On 4/22/24 08:59, Jens Remus wrote:
> This patch series adds support in SFrame to represent the frame pointer
> (FP) without the return address (RA) being saved on the stack (and/or on
> s390x in another register).
> 
> This is the second of two proposed alternatives:
> 1. The alternative patch series uses a dummy padding offset (invalid
>     offset from CFA value of zero) as RA offset to represent FP without
>     RA on saved on the stack.
> 2. This patch series changes the SFrame FRE count field into
>     a bitmap, to convey which offsets follow the FRE.
> 
> Note that it currently applies on top of my v3 patch series series that
> adds initial support to generate .sframe from CFI directives on s390x,
> although it is independent of that.
> 
> A SFrame FRE currently has a 4-bit field containing the offset count
> that follow the FRE. While this could account for up to 15 offsets (or
> 16, when excluding the mandatory CFA offset from CFA base register), it
> cannot represent which of these offsets actually follow.
> 
> Redefining the 4-bit count field into a 4-bit offset bitmap allows to
> track up to 4 offsets (or 5, when excluding the mandatory CFA offset
> from CFA base register).
> 

This approach, in its current form, immensely confines the future 
adaptability of the format.

My recommendation would be to avoid such changes to format where is 
becomes more restrictive for future needs.  While it is generally 
recommended to not add more registers to track, confining it now to 4 
(or 5) offsets now seems rather limiting.

I have two suggestions to resolve this issue of "FP without RA on 
stack".  I will reply on the other thread.

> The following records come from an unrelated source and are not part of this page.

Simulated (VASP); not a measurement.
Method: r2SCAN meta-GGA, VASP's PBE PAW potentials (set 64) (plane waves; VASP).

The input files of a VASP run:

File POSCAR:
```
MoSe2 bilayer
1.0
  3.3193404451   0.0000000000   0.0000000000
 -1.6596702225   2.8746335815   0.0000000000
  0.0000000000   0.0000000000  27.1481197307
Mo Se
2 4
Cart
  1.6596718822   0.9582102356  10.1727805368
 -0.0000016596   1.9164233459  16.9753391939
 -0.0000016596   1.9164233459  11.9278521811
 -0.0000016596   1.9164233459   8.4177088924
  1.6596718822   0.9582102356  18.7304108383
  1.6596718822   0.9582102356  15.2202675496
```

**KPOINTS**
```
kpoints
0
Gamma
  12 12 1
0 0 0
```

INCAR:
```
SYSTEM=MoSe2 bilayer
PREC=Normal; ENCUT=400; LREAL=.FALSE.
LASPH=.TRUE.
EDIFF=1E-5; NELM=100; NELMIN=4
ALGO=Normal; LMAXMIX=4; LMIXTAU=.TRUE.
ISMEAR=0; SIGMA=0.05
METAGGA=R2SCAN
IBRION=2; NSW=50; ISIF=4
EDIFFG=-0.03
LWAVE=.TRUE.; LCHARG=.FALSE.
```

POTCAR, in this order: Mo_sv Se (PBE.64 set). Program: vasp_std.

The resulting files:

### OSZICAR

> The main downside of this approach is that this is potentially a major
> change to the SFrame V2 format, which may require a bump to V3. The
> benefits are that (1) it does not add any dummy padding offsets, which
> would unnecessarily add bloat to the SFrame information, and that (2)
> it does not change any of the external SFrame API.
> Using a lookup table the bitmap can easily be translated into an offset
> count. Similar any logic that checks the presence of an offset can
> easily be implemented using a bit test.
> 
> Note that there is a minor implementation issue with regards to the
> internal API methods (callbacks), due to the change in SFrame format
> changing a method argument from count to bitmap.
> Additionally this initial implementation lacks better naming of the
> tracked register IDs and any update of the SFrame format specification.
> 
> Thanks and regards,
> Jens
> 
> 
> Jens Remus (1):
>    sframe: Represent FP without RA on stack
> 
>   gas/gen-sframe.c   | 66 ++++++++++++++++++++++++++++------------------
>   include/sframe.h   | 13 ++++++---
>   libsframe/sframe.c | 51 +++++++++++++++++++++++++++--------
>   3 files changed, 90 insertions(+), 40 deletions(-)
> 


^ permalink raw reply	[flat|nested] 5+ messages in thread

* Re: [RFC PATCH 0/1] sframe: Represent FP without RA on stack (bitmap)
  2024-04-22 23:59 ` [RFC PATCH 0/1] sframe: Represent FP without RA on stack (bitmap) Indu Bhagat
@ 2024-04-23  9:54   ` Jens Remus
  2024-04-25  7:58     ` Indu Bhagat
  0 siblings, 1 reply; 5+ messages in thread
From: Jens Remus @ 2024-04-23  9:54 UTC (permalink / raw)
  To: Indu Bhagat, binutils; +Cc: Andreas Krebbel

Am 23.04.2024 um 01:59 schrieb Indu Bhagat:
> On 4/22/24 08:59, Jens Remus wrote:
>> This patch series adds support in SFrame to represent the frame pointer
>> (FP) without the return address (RA) being saved on the stack (and/or on
>> s390x in another register).
>>
>> This is the second of two proposed alternatives:
>> 1. The alternative patch series uses a dummy padding offset (invalid
>>     offset from CFA value of zero) as RA offset to represent FP without
>>     RA on saved on the stack.
>> 2. This patch series changes the SFrame FRE count field into
>>     a bitmap, to convey which offsets follow the FRE.
>>
>> Note that it currently applies on top of my v3 patch series series that
>> adds initial support to generate .sframe from CFI directives on s390x,
>> although it is independent of that.
>>
>> A SFrame FRE currently has a 4-bit field containing the offset count
>> that follow the FRE. While this could account for up to 15 offsets (or
>> 16, when excluding the mandatory CFA offset from CFA base register), it
>> cannot represent which of these offsets actually follow.
>>
>> Redefining the 4-bit count field into a 4-bit offset bitmap allows to
>> track up to 4 offsets (or 5, when excluding the mandatory CFA offset
>> from CFA base register).
>>
> 
> This approach, in its current form, immensely confines the future 
> adaptability of the format.
> 
> My recommendation would be to avoid such changes to format where is 
> becomes more restrictive for future needs.  While it is generally 
> recommended to not add more registers to track, confining it now to 4 
> (or 5) offsets now seems rather limiting.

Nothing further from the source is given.